ChanServ changed the topic of #panfrost to: Panfrost - FLOSS Mali Midgard & Bifrost - Logs https://oftc.irclog.whitequark.org/panfrost - <macc24> i have been here before it was popular
rasterman has quit [Quit: Gettin' stinky!]
rkanwal has quit [Quit: rkanwal]
rkanwal has joined #panfrost
* icecream95 wonders if a G52r1 blob can be used with G52r0 after messing with the GPU properties a little
<icecream95> First I have to work out why eglGetDisplay is returning EGL_NO_DISPLAY
<HdkR> `EGL_DEFAULT_DISPLAY`? :)
jambalaya has quit [Ping timeout: 480 seconds]
<icecream95> Maybe debugging would be easier if I used EGL directly rather than via Waffle
jambalaya has joined #panfrost
<alyssa> icecream95: I assume so
<alyssa> Probably G76 too
rkanwal has quit [Quit: rkanwal]
<icecream95> Oops, Waffle is loading GL symbols from GLVND libGLESv2 rather than libmali
<alyssa> Yum
<alyssa> I wonder if that works on old versions of fedora
<alyssa> yum install waffle
<alyssa> nom nom nom
<icecream95> And of course pandecode is crashing: "Access to unknown memory 20900000001"

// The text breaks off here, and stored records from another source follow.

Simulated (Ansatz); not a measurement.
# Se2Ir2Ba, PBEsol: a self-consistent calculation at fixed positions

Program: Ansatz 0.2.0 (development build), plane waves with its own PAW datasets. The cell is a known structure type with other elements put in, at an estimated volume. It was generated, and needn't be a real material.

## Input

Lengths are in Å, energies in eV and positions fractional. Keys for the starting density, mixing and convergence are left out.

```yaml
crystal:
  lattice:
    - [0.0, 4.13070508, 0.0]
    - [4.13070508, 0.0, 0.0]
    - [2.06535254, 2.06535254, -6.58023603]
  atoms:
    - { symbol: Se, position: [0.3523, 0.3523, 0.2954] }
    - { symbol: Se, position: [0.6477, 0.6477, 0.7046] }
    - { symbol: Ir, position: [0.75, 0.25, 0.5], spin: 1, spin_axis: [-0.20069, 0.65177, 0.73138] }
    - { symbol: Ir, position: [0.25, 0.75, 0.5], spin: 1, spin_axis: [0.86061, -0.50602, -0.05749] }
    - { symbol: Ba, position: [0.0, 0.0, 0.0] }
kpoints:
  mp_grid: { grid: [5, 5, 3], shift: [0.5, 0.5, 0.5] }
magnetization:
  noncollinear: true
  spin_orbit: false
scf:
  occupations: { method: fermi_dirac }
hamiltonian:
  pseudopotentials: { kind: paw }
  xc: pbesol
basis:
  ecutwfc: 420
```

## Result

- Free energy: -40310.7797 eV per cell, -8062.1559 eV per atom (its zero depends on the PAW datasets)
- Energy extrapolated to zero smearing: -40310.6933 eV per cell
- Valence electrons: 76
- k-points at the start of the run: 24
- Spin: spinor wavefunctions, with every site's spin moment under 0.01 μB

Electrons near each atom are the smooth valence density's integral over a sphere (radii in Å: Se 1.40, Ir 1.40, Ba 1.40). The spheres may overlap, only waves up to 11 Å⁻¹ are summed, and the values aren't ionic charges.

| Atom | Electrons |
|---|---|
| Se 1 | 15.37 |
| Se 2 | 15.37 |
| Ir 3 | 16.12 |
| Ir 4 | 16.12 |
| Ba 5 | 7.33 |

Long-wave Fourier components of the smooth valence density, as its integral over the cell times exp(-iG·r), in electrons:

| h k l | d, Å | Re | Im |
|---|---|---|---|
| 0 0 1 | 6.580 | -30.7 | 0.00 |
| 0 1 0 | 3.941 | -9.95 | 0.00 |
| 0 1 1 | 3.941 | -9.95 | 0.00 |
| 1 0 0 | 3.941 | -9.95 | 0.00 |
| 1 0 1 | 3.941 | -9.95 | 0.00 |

<alyssa> pandecode: not the best software out there
<alyssa> pandecode: at least it uses genxml, now.
<icecream95> Maybe my Valhall branch of pandecode can still work on Bifrost? That had a few changes to make it work better
<alyssa> eh?
<alyssa> something I keep wanting is teaching GenXML about state dependence
<alyssa> e.g. only print the secondary preload section if secondary_shader is set
<alyssa> (and ideally, complain if it's nondefault.)
<alyssa> unfortunately, hard to do so in a way that isn't horrible, so i've Just Dealt with the verbosity...
<icecream95> panwrap will probably become even more of a mess when the next Mali architecture is released...
<alyssa> ugh.. probably..
<alyssa> v11, you mean?
<icecream95> Even v10 is a big mess, because I don't know all the command-stream commands
erle has quit [Ping timeout: 480 seconds]
<alyssa> *nod*
<alyssa> I guess they announce these things in May, don't they.. crap! :-p
<icecream95> Like: how does calling other buffers work? Does it keep using the same state, or start clean? There are four command-stream buffers, why is that?
* alyssa is still secretly hoping for FOSS csf firmware some day
<icecream95> alyssa: Say you've hacked into Arm and will release the entire kbase source unless they make free CSF firmware
<alyssa> oh no, public kbase source code! :p
<icecream95> Threaten to release the CPU and GPU designs as well if you need to
<icecream95> "Everyone is going to know how to make an ARM1 and you'll go bankrupt!"
<icecream95> Oops: JS: Job Hard-Stopped (took more than 50 ticks at 100 ms/tick)
<icecream95> alyssa: Weren't you getting GPU timeouts on G52 with panfrost before fixing some bug? I'm jusing using a stock Arm kbase, maybe it is broken in the same way
<icecream95> "brcmfmac: brcmf_sdio_bus_rxctl: resumed on timeout". This is the third bit of hardware I've used where the seems to be a mysterious connection between the GPU and wifi!
erle has joined #panfrost
JulianGro has quit [Remote host closed the connection]
guillaume_g has joined #panfrost
digetx has quit [Ping timeout: 480 seconds]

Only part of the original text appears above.